Ozark Highlands Trail: Trip 1
Last winter, we hatched a plan to backpack the whole Ozark Highlands Trail with our friends Britt and Debbie. While we've all hiked a ton, none of us has spent much time on the OHT. One weekend trip each spring and one each fall should be enough to finish the 225-mile trail by the time Mandy graduates from high school.
We want to do the trail sections in order, from west to east. We started walking at Lake Fort Smith State Park.
Britt is super-active and very strong - he hikes a lot, and runs half marathons. But a stroke six years ago left him more or less unable to feel what the right side of his body is doing, so everything he does requires a lot of concentration. This is the first backpacking Britt has done since the stroke, and he had to adjust to the additional weight of a pack. One little moment of inattention resulted in a nasty spill that nearly knocked me down, too, and he cut his hand badly where he landed on a rock.
It's really too early in the spring for creek crossings to be pleasant, but we swapped to water shoes and got across. On the other side of the stream, we had lunch while we waited for our feet to dry out enough to put socks and boots back on.
There were lots of little silly moments too. Mandy's new trail name is 'seventeen' because of the shape of the scratches on her left leg from a serious altercation with a bramble bush. Debbie injured herself while pooping - actually, the injury was incurred by some complicated problem with her folding shovel, but this is an unimportant detail. Someone got lost outside their tent semi-naked in the dark. We won't tell you who. (Here's a hint: it wasn't me.)

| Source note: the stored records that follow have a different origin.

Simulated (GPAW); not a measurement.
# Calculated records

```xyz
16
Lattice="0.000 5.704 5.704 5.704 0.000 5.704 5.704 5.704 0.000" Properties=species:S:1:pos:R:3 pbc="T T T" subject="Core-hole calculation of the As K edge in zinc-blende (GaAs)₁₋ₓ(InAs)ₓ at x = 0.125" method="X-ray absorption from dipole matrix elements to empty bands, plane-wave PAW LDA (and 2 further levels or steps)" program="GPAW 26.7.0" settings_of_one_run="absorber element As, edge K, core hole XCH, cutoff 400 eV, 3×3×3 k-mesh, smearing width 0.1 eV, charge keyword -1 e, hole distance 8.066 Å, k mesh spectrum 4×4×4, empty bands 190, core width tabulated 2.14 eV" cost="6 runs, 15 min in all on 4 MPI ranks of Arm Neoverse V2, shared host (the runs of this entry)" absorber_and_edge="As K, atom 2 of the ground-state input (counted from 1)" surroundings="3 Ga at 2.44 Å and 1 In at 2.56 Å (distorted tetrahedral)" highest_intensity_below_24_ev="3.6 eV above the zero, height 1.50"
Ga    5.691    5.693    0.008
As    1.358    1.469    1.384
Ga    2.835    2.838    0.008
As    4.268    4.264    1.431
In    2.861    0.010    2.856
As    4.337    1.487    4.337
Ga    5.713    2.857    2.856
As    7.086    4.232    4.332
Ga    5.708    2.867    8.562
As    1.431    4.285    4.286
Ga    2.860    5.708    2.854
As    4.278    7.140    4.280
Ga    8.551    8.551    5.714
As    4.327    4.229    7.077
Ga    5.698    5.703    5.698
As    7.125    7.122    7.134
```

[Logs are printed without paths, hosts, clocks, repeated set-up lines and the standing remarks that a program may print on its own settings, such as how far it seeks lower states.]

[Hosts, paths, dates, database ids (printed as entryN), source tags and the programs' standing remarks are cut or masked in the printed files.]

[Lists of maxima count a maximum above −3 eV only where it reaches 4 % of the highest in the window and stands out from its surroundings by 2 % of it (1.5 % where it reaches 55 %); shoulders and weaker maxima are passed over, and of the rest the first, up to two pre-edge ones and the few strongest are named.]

Mandy did a great job of being independent this weekend. Even just a year ago, she had to be prompted to do nearly everything when we camped with her. When her tent was set up, we had to tell her to put in her pad, and then her sleeping bag. She had to be reminded and helped, a lot. But this weekend, suddenly, she was almost completely autonomous. We'd look up from setting up our own tent to find that hers was already standing. I'd finish changing into my warmer evening clothes, and realize that she'd already changed, too. It's nice to watch her being capable and independent.
We had a good weekend, doing good things with good people. Sometimes I wish I could take a snapshot of a feeling, the way we capture pictures of trees and waterfalls. I wish I could save those memories in a scrapbook, to remember feeling cheerful and content and loved and at peace.